Skills Guide

Teaching: Growth Mindset

Growth Mindset

Why This Skill Matters

A growth mindset is essential for resilience because it allows students to see ability as something that can be developed rather than fixed. Without this mindset, students often avoid challenges, fear mistakes, or disengage to protect self-image. Teaching a growth mindset helps students understand that struggle is part of learning and that setbacks are opportunities to grow rather than evidence of failure.
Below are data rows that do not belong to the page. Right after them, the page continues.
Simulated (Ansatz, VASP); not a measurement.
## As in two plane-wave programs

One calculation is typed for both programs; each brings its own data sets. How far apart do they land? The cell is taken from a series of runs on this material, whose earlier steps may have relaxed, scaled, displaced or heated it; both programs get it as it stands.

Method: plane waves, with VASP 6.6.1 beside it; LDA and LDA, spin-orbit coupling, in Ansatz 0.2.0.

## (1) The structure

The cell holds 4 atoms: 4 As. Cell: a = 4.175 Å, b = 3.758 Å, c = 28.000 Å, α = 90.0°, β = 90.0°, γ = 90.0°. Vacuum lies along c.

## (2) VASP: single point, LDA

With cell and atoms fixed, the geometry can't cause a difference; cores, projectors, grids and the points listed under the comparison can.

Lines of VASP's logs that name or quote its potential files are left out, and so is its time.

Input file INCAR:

Student Challenges This Skill Helps Address

  • Fear of failure
  • Avoidance of challenge
  • Giving up quickly when tasks feel difficult
  • Negative beliefs about ability

How WhyTry Builds This Skill

WhyTry builds a growth mindset through Problem Solving, where mistakes are treated as feedback and learning opportunities. Motivation & Resilient Mindset reinforces this by helping students reframe challenges and persist through difficulty. Facilitators guide reflection that normalizes struggle and highlights how effort, strategy, and support lead to growth.

Problem Solving

(“Jumping Hurdles”)
In Problem Solving, a growth mindset is built by reframing mistakes as feedback rather than failure. Facilitators guide students to analyze what didn’t work, adjust strategies, and try again. Processing helps students understand that ability develops through effort and learning, which reduces fear of failure and supports resilience.

Motivation & Resilient Mindset

(“Motivation Formula”)
Motivation & Resilient Mindset reinforces a growth mindset by helping students manage frustration and discouragement. Facilitators guide reflection on self-talk and beliefs about ability, emphasizing that struggle is part of growth. This processing strengthens students’ willingness to persist through challenges.